Episode 94: Don’t have time to connect with your partner? We show you how with this one simple rule

In this episode, Kim and Rog get real about how hard it is to find time to connect—and they offer a practical, research-backed framework that helps busy couples reconnect in just five simple touchpoints a week.

Spoiler: It doesn’t mean carving out hours you don’t have. It’s about being intentional with the time you already do.

Kim shares a conversation she had over the holidays with a friend who felt stuck in a no-time-to-connect loop. She and her partner were doing everything right—working hard, raising kids, being present parents—but by the time the kids were in bed, there was nothing left in the tank. Rog adds that this isn’t a one-off story; it’s what so many couples are experiencing.

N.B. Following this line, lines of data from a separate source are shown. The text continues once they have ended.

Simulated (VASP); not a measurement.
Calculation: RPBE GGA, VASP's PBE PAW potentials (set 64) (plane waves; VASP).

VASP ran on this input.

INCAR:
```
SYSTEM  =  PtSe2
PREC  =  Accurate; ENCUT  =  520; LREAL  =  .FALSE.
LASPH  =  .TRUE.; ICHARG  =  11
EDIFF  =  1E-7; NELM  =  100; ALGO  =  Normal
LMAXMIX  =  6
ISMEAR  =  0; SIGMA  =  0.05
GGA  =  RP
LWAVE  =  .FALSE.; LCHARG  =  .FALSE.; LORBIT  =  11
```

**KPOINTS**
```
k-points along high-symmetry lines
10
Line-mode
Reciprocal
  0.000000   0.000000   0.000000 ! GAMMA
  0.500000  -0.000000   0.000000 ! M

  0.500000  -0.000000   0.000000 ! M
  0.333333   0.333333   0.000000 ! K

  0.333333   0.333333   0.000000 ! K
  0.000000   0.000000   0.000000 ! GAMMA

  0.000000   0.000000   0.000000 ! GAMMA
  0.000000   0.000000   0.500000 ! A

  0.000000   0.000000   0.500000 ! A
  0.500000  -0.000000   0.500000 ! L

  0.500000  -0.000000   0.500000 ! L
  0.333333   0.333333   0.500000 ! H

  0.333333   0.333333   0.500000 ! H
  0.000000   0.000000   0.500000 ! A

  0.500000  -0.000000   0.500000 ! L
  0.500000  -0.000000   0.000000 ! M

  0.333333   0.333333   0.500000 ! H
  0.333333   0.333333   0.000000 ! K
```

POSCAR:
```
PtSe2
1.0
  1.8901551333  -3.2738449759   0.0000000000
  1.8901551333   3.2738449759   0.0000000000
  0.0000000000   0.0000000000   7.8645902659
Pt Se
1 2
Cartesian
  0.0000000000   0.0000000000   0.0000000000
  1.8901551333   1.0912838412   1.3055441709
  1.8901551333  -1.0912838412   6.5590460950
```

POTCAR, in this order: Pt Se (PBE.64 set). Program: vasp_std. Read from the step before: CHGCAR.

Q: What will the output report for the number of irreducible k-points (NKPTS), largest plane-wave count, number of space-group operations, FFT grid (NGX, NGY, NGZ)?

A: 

And when connection starts to feel like a luxury, everything shifts. Instead of feeling like partners, you start to feel more like co-managers. Life becomes functional, not fulfilling. You stop learning new things about each other. You stop being a team.

Kim compares this to a well-organized cupboard: When life gets stressful, and you need to grab something in a rush, that organized cupboard is a lifesaver. But if the cupboard is chaos? That stress gets amplified. Your relationship is the same. If you’ve built connection habits, the relationship supports you. If you haven’t, you feel the cracks when life gets hard.

Connection Needs to Be a Habit

Your relationship is an ecosystem. When you care for it regularly, it takes care of you. And the best way to do that? Make connection a habit.

So how much time do happy couples spend connecting? Research from the Gottman Institute says the magic number is five hours a week.

Seem impossible? Don’t panic. Kim and Rog break it down into five realistic touchpoints you can slot into your day without needing extra hours.

The 5 Touchpoints of Connection

1. The 2-Minute Wake-Up Moment

Start your day together—literally. Just two minutes of eye contact, a cuddle, or asking “How did you sleep? ” sets the tone. It’s not about solving anything. It’s just about starting the day as a team.

2. The 5-Minute Morning Check-In

Over coffee or while packing lunches, take five minutes to talk logistics and feelings. Ask each other:

  • What’s on your plate today?
  • Anything you’re not looking forward to?
  • How can I help?

If mornings are messy, Rog suggests a quick voice note or a couple of texts. Connection doesn’t have to be perfect—it just has to happen.

3. The 10-Minute Reunion Reset

When you come back together after the day, shift from “me mode” to “we mode.”
It might not be a Hollywood-style hug at the door—but maybe it’s making a cup of tea or pouring a wine together while dinner’s being made. Just be in the same space, side by side, for 10 minutes.

4. The 10-Minute Pre-Bed Wind-Down

Phones down, lights low. Share something from your day. Ask:

  • What’s one thing that surprised you today?
  • What’s something I did this week that made you feel loved?

No to-do lists or problem-solving. Just closeness.

5. The 2-Hour Deep Connection (Per Week)

This is your weekly deep-dive. The Gottmans found that this kind of planned quality time builds emotional trust and reignites attraction.
It doesn’t have to be dinner and a movie (though it can be). Kim and Rog give options:

  • One 2-hour date
  • Two 1-hour blocks (like a walk or board game)
  • Four 30-minute mini dates (coffee run, playlist swap, card game)
  • At-home wine + candlelight “date night” while the kids watch a movie

Mix it up. The point is to reconnect on a deeper level, not just manage logistics.

Habit Stack It

You’re already waking up, going to bed, making tea, packing lunches. Just layer connection into what’s already happening. It’s called habit stacking, and it works. The more you do it, the more automatic it becomes.

Rog and Kim are clear: this isn’t about perfection or pressure. It’s about repetition. Small things often. Over and over again. And the bonus? Once connection becomes your norm, your relationship starts to feel lighter, safer, and more fulfilling—because now it’s built to support you both when life gets loud.